When Ramnarayan Prajapati began making Blue Pottery artefacts in the mid-1980s, he had to carry the items on a bullock cart and bus from Kot Jewar to Jaipur, a distance of about 40 km.
Prajapati turned to pottery to make ends meet. His father did some farming on their 6 bighas (0.275 acres) of land in Kot Jewar but that was only in the monsoon.
“The water in our area was saline. We could do farming only in the monsoon. We grew wheat for our own consumption. We were barely able to make ends meet,” says Prajapati, now 53.
He had to drop out of school after class 8 to help his family financially, but by the dint of his hard work and determination, Prajapati created a successful business.
This first-generation businessman formed his company, RN Blue Art Pottery, in 1990. Today, it sells artefacts in India, the US, the UK, Dubai and Canada and has an annual turnover of Rs30 lakh.
Prajapati has not flourished alone. He has taught Blue Pottery to around 300 people from his village, lifting them from a life of penury to a life of dignity.
Blue Pottery is said to be of Turko-Persian origin but it is historically linked to Jaipur and even got the Geographical Indication or GI tag in 2006. Jaipur ruler Maharaja Sawai Ram Singh II was a great patron of the arts. He founded a school of art where different art forms were taught and flourished. He sent artisans to Delhi to learn from the masters there.
Determined to succeed
Prajapati recalls that in the early 1980s, his elder brother had joined some gemstone units as a child in Jaipur to earn money. He later learnt Blue Pottery and worked in some units.
Prajapati got two jobs as an office help in government organisations in Jaipur but he did not want to do the monotonous work.
“I wanted to do something different. I wanted to learn Blue Pottery but my elder brother was against it. I worked for some time but left the jobs and started learning the craft I loved,” says Prajapati.
He worked in different units and learnt from Kripal Singh Shekhawat, a renowned craftsman who revived Blue Pottery and was conferred with the Padma Shri in 1974. He is also called the father of Blue Pottery for his contribution to the craft.

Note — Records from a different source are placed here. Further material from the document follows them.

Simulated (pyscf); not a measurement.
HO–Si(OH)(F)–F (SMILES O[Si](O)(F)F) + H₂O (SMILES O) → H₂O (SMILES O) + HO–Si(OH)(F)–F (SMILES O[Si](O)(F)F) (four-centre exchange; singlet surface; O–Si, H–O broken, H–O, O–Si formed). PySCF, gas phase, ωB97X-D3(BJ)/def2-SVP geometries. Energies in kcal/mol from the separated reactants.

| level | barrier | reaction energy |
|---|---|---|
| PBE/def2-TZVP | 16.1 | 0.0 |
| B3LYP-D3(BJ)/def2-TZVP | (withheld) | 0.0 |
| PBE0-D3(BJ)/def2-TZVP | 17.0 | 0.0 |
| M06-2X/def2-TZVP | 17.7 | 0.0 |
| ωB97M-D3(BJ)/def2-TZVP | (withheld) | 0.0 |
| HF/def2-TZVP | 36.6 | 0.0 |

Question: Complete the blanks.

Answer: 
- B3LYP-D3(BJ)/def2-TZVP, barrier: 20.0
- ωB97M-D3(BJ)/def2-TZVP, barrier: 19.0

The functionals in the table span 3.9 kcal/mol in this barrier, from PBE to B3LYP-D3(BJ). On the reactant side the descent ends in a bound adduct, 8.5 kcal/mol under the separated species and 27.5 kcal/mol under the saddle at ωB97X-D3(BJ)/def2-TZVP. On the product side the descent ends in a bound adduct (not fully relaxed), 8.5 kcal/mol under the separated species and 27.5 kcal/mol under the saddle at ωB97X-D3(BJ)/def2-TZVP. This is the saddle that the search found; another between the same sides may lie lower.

“When I was working with Kripal ji, Leela Bordia, a businesswoman, came to visit once. I met her and got her address. Later I told my brother we could start a Blue Pottery business but he was doubtful how we would market it,” he says.
The brothers approached Leela, who was sceptical.
“She gave us some designs and told us to create samples. After she saw our work, she was pleased and gave us our first order.”
Luckily, for Prajapati, an NGO came to work with the artisans and supported them in setting up a gas furnace in place of a wooden one and helped them with marketing by taking them to exhibitions and trade fairs to sell their handicrafts.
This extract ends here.